Primary Artifact Analysis

The North American Review




Invigorating, even messy pandemonium: this was the character of print culture at the time of this novel’s publication, in 1810. Without a doubt, Rosa proves itself to be a metanarrative due to the author’s complex relationship with such pandemonium: he or she incorporates criticism, satire, exploration, celebration, and even bewilderment as the characters go about their journeys in the storyline. Really, the characters cannot escape the language that swirls through the air; it is part of their identity in the setting of this new country; it is part of who they are on the most fundamental of levels. Even if the characters themselves do not contribute to journals, they chatter together, trying to make sense of the traditions they inherited from Great Britain, trying to find the bits of truth in the sensationalized, trying to accept the criticism of visionary youths, and trying to make their generation and thus national identity distinctive but always tasteful. Ultimately, something drastic is unfolding, and more and more people can begin to help define whatever that is simply because they are on the streets, engaging, breaking the silence.
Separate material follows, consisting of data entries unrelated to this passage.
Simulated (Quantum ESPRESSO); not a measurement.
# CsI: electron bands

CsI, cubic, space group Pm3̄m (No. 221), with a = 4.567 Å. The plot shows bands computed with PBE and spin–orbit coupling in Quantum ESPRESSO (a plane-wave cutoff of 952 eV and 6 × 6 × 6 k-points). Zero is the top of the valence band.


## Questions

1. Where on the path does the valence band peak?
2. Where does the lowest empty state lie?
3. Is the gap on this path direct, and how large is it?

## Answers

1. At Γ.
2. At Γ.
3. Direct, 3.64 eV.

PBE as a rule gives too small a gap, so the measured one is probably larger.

I chose The North American Review, which is considered to be the first literary magazine, for this component of the project, since in it you can clearly see the way that society during the early nineteenth century attempted to embrace a wide variety of pieces while still operating with a set of high standards; a clear structure; and, quite interestingly, metanarrative essence. Although daily life in such buzzing publishing cities as New York, Boston, Philadelphia, and Baltimore brought one into contact with many literary and linguistic influences, at the end of the day, only certain voices and perspectives were selected and captured in literary journals. Thus, from the chaos arose a markedly lucid, scholarly, ambitious body of works. Of course messy snippets from the streets would not make it into the second volume in 1815; the revolutionary poet Walt Whitman was not a prominent figure until later on in the century.



I found this section to be striking and relevant, as there is this sense of resentment towards the blooming literary culture in the years in which the Early Republic was transitioning into its own version of Romanticism and attempting so desperately to define American literature, to establish an unbreakable identity. This is directly related to the metanarrative evident in all throughout Rosa. The anonymous author was, in many respects, concerned with the sort of superficiality that came from overly conscious and almost feverish efforts to pinpoint one particular sort of identity. Many American were making proposals, so to speak, so in Rosa, readers are finally given the chance to recognize the accidental beauty and meaning against such an overwhelming backdrop; the author, as a literary strategy, throws everything into the pot and simultaneously laughs at the absurdity and realizes that perhaps this is precisely what American literature is: an ever-changing pastiche. Ultimately, the characteristics of the American literary consciousness ought to evolve over time, naturally; there must not be too much interference lest we chop off streams that could very well have the potential to define entire movements within this civilization.